As negotiations resume today in Vienna between Iran and the five permanent members of the UN Security Council plus Germany, the Atlantic Council’s Iran Task Force introduces two papers that outline options for unwinding US and European sanctions against Iran—a key element of any long-term agreement curbing Iran’s nuclear program.
“Easing US Sanctions on Iran,” by Kenneth Katzman of the Congressional Research Service, examines actions the United States could take to wind down sanctions imposed on the Islamic Republic beginning with the 1979 revolution and ratcheted up over the past decade as a means to deter the development of Iran’s nuclear program.
Among the possible steps outlined in the piece, Katzman highlights a key piece of legislation, the Iran Sanctions Act, set to expire as scheduled at the end of 2016. Katzman notes that allowing this act to sunset “would reopen Iran’s energy sector to unimpeded foreign investment and would enable Iran to begin expanding oil and gas production again after many years of stagnation.”
In a companion piece, “Easing EU Sanctions on Iran,” Cornelius Adebahr of the Carnegie Endowment for International Peace notes that European sanctions relief must be coordinated with the United States in order to ensure that European businesses can return to the Iranian market without fear of facing so-called secondary sanctions by US authorities.
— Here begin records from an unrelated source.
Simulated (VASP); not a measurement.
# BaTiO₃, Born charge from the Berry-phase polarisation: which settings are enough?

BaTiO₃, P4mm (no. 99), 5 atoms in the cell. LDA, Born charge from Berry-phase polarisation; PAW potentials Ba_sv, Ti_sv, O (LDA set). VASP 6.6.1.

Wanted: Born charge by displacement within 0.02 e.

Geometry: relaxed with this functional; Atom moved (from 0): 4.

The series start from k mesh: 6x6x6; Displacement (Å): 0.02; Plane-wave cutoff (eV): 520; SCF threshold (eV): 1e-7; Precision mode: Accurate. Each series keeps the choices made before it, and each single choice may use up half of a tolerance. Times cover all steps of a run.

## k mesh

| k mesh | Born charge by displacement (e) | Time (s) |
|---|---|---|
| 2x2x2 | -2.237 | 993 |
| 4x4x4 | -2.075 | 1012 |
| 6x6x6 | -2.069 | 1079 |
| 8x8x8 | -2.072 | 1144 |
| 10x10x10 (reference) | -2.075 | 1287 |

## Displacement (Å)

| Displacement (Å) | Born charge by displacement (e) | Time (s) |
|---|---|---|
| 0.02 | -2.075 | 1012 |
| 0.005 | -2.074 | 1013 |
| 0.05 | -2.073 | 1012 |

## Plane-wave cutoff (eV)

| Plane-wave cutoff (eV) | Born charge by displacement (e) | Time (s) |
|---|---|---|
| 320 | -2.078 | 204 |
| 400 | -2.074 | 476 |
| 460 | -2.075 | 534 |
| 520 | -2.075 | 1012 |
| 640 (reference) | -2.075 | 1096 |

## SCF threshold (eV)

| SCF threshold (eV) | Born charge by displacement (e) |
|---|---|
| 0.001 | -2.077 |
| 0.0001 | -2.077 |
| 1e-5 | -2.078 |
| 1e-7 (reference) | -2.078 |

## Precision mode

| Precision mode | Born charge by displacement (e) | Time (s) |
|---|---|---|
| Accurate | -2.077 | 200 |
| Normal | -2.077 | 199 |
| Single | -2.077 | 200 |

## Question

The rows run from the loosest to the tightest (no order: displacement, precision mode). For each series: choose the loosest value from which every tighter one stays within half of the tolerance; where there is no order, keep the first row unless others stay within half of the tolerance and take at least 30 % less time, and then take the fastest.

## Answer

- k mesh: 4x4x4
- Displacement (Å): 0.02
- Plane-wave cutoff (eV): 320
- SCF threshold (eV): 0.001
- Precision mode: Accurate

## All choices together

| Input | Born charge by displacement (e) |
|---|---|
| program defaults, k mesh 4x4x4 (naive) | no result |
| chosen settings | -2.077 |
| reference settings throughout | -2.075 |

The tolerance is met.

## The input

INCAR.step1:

Adebahr suggests that sanctions relief focus on four areas identified by the Iranians as among their top priorities:
- Allowing foreign countries to import Iranian oil and gas freely;
- Unfreezing the estimated $100 billion in Iranian oil revenues currently frozen in foreign banks;
- Easing restrictions on financial transactions with Iran involving the civilian economy; and
- Delisting a number of Iranians currently on travel ban lists.